A race in Ankara: Who will replace Erdoğan?
Turkish Prime Minister Tayyip Erdoğan has been criticizing the opposition parties for some time over their inability to announce their candidates for the first round of the presidential elections on Aug. 10.
Indeed, they have not announced them.
Devlet Bahçeli, the leader of the Nationalist Movement Party (MHP), has been touring other opposition parties in search of a joint candidate against Erdoğan for a while. Yesterday, he denied reports that he had asked President Abdullah Gül to be the opposition’s candidate.
Kemal Kılıçdaroğlu, the leader of the Republican People’s Party (CHP), has been touring trade unions and NGOs to be able to come up with a moderate name from within his party who can attract votes from other parties if the election extends to the second round on Aug. 24.
The People’s Democracy Party/Peace and Democracy Party (HDP/BDP) are living in their own universe. They seem to be focused on a possible bargain with Erdoğan to get concessions on the Kurdish issue, as the candidate will need a 50 percent plus 1 vote to ascend to the Presidential Palace on top of Çankaya Hill in Ankara.
But Erdoğan has not announced his candidacy either. He has not announced his candidacy – and neither has anyone else from his ruling Justice and Development Party (AK Parti).
He had said in early May that the name would be clear by the end of May, now he says it will be clear by the second half of June.
Abdülkadir Selvi of pro-government daily Yeni Şafak wrote in his column that a PollMark study recently showed that Erdoğan could get 53 percent in the first round, if he is named as a candidate. Selvi also wrote that the PM’s wife, “Who used to be against” Erdoğan being president, was now “more flexible. This might sound like Kremlinology alla Turca in the 21st century to some of you, but why then is Erdoğan not announcing his candidacy?
Here is another question, the million-dollar question: Who will replace Erdoğan as PM and leader of the AK Parti?
That is the biggest worry of the party’s heavy guns who are afraid that after a charismatic and powerful leader like Erdoğan, perhaps only Abdullah Gül could hold the party together and avoid a regression or perhaps a split, as happened to the Motherland Party (ANAP) after the late Turgut Özal.

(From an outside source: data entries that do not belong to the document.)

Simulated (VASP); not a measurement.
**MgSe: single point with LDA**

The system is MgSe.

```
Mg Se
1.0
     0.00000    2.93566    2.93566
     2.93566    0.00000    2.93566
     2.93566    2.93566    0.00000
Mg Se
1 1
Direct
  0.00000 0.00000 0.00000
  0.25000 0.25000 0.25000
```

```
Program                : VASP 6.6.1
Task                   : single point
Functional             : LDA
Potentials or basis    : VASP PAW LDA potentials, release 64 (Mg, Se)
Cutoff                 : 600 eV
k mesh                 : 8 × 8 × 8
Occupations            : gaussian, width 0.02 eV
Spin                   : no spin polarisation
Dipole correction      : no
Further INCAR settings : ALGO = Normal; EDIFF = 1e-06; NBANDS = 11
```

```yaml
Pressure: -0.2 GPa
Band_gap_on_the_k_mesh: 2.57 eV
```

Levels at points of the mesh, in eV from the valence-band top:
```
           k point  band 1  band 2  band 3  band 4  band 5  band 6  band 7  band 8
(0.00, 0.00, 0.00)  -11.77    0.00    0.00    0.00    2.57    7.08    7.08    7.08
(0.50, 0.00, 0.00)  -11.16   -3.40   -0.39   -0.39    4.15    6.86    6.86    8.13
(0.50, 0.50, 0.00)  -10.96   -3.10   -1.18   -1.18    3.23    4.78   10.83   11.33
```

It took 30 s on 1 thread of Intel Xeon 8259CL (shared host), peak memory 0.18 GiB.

But following Erdoğan’s remarks that he would like to be a president who will use all of the position’s powers and also de facto lead the party (which is not constitutional), Gül made it clear that he would not take part in that game under those circumstances and take a step aside to clear the way for his long-time fellow Erdoğan.
That is the main problem now. Erdoğan knows that without Gül, he could risk the future of his party and power, but with Gül he will not be able to exercise the amount of power he desires to rule the country.
So the actual question, the $10 million question: Does Erdoğan want anyone to replace him anyway? Or does he want to have actual control over all possible positions as president?
That is a hard question to answer. So, it is still possible that, in order not to lose his power as PM, he might revise his decision to keep a ban on serving more than three consecutive terms in Parliament, which is necessary to be PM, and ask Gül to run for a second term as president. Or he might not step down from his words, put his candidacy forward, and take all foreseeable risks for his and his party’s future.